May is Preservation Month and we’re recapping previous Most Endangered Historic Places listings in the nominator’s own words. Check back this month to hear updates on the Carr Greer Farmhouse, Edith Bolling Wilson Birthplace Museum, Ashland Theatre.
This update is on the Warm Springs Bath Houses and Gibson Cottage courtesy of Phil Deemer of Preservation Bath, formerly known as the Friends of the Pools.
What prompted you to submit a nomination for the Most Endangered Historic Places list?
[Preservation Bath has] two places on the Endangered list—the Bath Houses at the Warm Springs Pools (2010) and the Gibson Cottage (2015). Some of Bath County’s oldest structures, they were suffering from years of neglect by their owners. We wanted to do all we could to highlight their historic importance and to focus attention on their threatened status.
What condition are the Warm Springs Bath Houses and Gibson Cottage in today?
We have learned that progress takes time and that not every “cause” is going to have a happy ending. After eight years of doing all we could to advocate for action to save the Bath Houses, the owner (the Omni Homestead) has finally put together its plan, hired architects and set a schedule for the proper historic restoration of the Pools buildings. That is the good news story.
The Gibson Cottage, however, may be lost. Vandals recently pulled down the front of the building and the roof has collapsed. It appears that its previous sad condition coupled with the damage done by the vandals have left no hope for proper restoration. There is a chance that some parts of the old cottage can be reused/retained in a reconstruction effort.

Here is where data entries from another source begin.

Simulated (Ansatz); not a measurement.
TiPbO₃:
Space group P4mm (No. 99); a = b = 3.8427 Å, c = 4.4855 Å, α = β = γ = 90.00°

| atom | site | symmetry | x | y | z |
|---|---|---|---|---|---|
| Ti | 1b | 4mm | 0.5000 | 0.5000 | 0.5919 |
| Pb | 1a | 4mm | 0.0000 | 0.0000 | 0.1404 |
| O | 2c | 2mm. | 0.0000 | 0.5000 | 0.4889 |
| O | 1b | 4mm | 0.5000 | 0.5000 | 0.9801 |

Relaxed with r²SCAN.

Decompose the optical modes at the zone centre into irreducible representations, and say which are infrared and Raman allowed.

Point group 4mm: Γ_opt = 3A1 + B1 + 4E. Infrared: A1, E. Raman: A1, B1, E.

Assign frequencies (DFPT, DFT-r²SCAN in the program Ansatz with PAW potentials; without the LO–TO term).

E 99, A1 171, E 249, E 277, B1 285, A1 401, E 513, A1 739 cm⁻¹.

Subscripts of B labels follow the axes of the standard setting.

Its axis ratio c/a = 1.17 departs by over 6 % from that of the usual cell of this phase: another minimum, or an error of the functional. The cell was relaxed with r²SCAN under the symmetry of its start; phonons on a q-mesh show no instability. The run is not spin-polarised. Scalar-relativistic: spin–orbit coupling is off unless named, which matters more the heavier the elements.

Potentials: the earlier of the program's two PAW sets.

How did being included on the Most Endangered Historic Places list help amplify your preservation efforts?
Both listings were valuable. They gave us media attention and helped us build our social media network of supporters. Perhaps most importantly, they told us that others across the Commonwealth supported our efforts and cared about our historic treasures.
How has the local community supported preservation efforts for your listings?
Our POOLS stickers are on cars all over Bath County. Our bright yellow “Save the Pools” yard signs lined the highway between the hotel and the Pools in Warm Springs. Every delegation from Omni headquarters in Dallas saw the stickers and yard signs. The community’s message to them was clear—the Pools are Bath County.
While the Pools garnered national attention, the Gibson Cottage is more of a local issue. Very few people probably know that it is one of the surviving structures from the cottage row of the old (now long gone) Warm Springs Hotel. They knew the cottage instead as the home of one of Bath County’s beloved teachers, Lucille Bonner. She lived there for many years and her home was a place for kids and adults to gather. After she died and the cottage sat empty, it stood as a sad reminder that buildings need owners who care.
How can the public further support your listing today?
Like us on Facebook or email us at firstname.lastname@example.org to learn what is new and what you can do to help. Both the Bath Houses and the Gibson Cottage are located within the newly approved Warm Springs and West Warm Springs National Historic District. We have lots of work to do to build walking/cycling trails, install interpretative signs, etc.
What advice would you give to local organizations or individuals trying to preserve historic places in their communities?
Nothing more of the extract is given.